WASHINGTON, March 21, 2013 – Total U.S. petroleum deliveries (a measure of demand) were down 4.1 percent for February against the same month a year ago – to the lowest February level in 20 years (since 1993).
“Declining numbers for most of the key products isn’t consistent with a robust recovery,” said API Chief Economist John Felmy. “Although there’s been some encouraging news on employment and manufacturing, fuel demand is an important indicator of where the economy is – and it’s headed in a different direction.”
Gasoline deliveries were down from February a year ago by 3.1 percent while distillate deliveries fell by 7.3 percent, driven by the relative weakness of ultra-low-sulfur distillate deliveries (down by 6.1 percent from February 2012). February demand was also down for kerosine jet fuel by 8.7 percent and for residual fuel oil by 12.6 percent, although it rose for other oils by 4.8 percent.
Refinery gross inputs fell below 15.0 million barrels per day for the second month in a row. Production of all major refined products – gasoline, distillates, jet fuel, and residual fuels – was higher than demand, so products were exported, with an overall increase of 11.7 percent in February compared with the same month in 2012. Gasoline production was up by 0.8 percent to 8.7 million barrels per day, the second highest February output ever recorded, although down from January 2013. Distillate fuel production rose to its highest ever February level, though also down from the prior month.
In February, total imports were at 9.9 million barrels per day, their lowest level since 1998 and down by 5.8 percent from the prior year. Crude oil imports were at their lowest February level in 16 years (since 1997), while refined product imports rose by 8.6 percent from February a year ago.
The refinery utilization rate averaged 83.8 percent for February, down 2.1 percent from the prior month and 2.7 percent from February 2012. API’s latest refinery operable capacity was 17.398 million barrels per day (in December).
Total U.S. crude oil production at nearly 7.1 million barrels per day was up from the prior month, the prior year (by 13.9 percent) and prior year to date. Year-over-year increases in domestic crude oil production have occurred for 17 straight months.
The number of oil and gas rigs increased from 1,756 in January to 1,762 in February, according to the latest reports from Baker-Hughes, Inc., and has stayed below 2,000 for 14 straight months.

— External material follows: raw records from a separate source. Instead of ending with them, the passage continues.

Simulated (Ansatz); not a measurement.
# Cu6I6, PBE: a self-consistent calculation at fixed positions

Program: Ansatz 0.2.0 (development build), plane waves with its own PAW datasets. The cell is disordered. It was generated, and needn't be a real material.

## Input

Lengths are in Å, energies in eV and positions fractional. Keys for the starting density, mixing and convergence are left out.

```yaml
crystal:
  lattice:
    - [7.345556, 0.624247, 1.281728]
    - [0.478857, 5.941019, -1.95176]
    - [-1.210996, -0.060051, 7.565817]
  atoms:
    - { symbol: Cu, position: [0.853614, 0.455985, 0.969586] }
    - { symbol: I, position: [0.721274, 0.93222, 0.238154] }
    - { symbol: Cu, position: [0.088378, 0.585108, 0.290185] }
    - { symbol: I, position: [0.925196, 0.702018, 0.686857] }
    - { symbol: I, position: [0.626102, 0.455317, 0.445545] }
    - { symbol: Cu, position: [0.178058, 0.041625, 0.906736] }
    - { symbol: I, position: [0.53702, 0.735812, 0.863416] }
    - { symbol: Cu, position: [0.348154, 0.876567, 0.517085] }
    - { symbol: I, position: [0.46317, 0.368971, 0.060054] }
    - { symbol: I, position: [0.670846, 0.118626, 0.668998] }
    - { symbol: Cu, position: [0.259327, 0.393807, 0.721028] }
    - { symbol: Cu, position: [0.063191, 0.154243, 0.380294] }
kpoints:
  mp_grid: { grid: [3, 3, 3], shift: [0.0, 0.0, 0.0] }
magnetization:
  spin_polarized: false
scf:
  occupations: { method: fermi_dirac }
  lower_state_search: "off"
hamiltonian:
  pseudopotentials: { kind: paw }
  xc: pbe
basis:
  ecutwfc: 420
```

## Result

Crude oil stocks ended February at 379.0 million barrels per day, the highest February inventory levels in 82 years (since 1931). Crude stocks were up 1.9 percent from the prior month, and up 9.2 percent from the prior year. In February, motor gasoline stocks ended down by 1.5 percent from the prior month, January 2013, and down 0.2 from the same period last year, to 230.2 million barrels. Distillate fuel stocks ended at a five-year low, down 12.1 percent to 122.6 million barrels from year ago levels.
API is a national trade association that represents all segments of America’s technology-driven oil and natural gas industry. Its more than 500 members – including large integrated companies, exploration and production, refining, marketing, pipeline, and marine businesses, and service and supply firms – provide most of the nation’s energy. The industry also supports 9.2 million U.S. jobs and 7.7 percent of the U.S. economy, delivers $85 million a day in revenue to our government, and, since 2000, has invested over $2 trillion in U.S. capital projects to advance all forms of energy, including alternatives.